I was inspired to write this post by a good friend check out his blog at http://omarmichaelfrazier.typepad.com. I am not a daddies girl, in fact I can't even relate to what it feels like. My mom has been with my step dad since I was three years old. While he has been the best dad he knows how, and have taught me many things there is an emptiness. My mother left Arkansas when I was 1 month old leaving my dad behind. He came to visit my sisters and I when I was around 4 or 5 years old that was the last time I saw him face to face. He has called over the year on occasion, and I have gotten to ask all the question I want about our relationship. However, Because I was so young when my mom left he and I didn't have a bond. This caused me to wonder what it would be like to have him raise me, and made conversation awkward. In other words I didn't miss him, not until a few years ago. I grew up feeling like things happen, so you have to forgive and move on.
Our parents are human and make mistakes in life too. Besides I had no reason to be mad at him for not being there all these years. My parents where both young, and in love when they divorced.Everyone has to go through life and learn it's lessons. They are still in love with each other even though they have both been married for years. When I speak with my dad all he does is tell me how much he loves my mom. This bothered me at first because we have already lost so much time in our relationship. Why waste it talking about mom, but I let it go.
How has this all affected me? Well now that I am grown and can see my baby girl interact with her father I understand. I missed a lot with my dad the moments when he is tickling you under your arm, and you share a special nick name. I watch my daughter with her father and the joy in her eyes makes it all worth it for me. I missed it but she got it, and that's what count.
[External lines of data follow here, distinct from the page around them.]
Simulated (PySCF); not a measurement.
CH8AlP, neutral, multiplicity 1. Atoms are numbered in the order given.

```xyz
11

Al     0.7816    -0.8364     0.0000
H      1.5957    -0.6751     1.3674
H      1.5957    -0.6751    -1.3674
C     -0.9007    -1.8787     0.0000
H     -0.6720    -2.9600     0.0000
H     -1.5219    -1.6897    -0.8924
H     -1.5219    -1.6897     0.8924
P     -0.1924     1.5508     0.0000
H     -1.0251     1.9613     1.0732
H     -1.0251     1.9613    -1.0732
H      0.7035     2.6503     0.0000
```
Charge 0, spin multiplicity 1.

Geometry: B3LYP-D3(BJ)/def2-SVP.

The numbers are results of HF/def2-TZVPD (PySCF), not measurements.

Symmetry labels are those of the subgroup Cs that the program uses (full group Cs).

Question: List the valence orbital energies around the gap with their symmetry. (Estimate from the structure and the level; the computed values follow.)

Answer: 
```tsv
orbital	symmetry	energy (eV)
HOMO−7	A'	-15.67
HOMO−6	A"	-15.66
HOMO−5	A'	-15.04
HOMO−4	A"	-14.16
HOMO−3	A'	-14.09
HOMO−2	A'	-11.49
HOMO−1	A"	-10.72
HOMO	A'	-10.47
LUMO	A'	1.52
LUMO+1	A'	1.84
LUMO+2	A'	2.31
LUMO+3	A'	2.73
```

It took me some years to fully understand what it mint to be loved by the opposite sex. I had to learn the hard way that you can't be naive with men. I am a very friendly person and meet people easily. This can be taken the wrong way by men if your not carful. I also learned that being a female if you don't have male figures around men will try to take advantage. With all of this said I still love my dad and look forward to us one day getting to spend time together.
My advice for any woman out there who can relate to my story always forgive, because every moment counts. Every moment that you have to tell your parents I love is special, and worth it. While getting to know someone that you don't know can be hard I am up for the challenge. I love my father!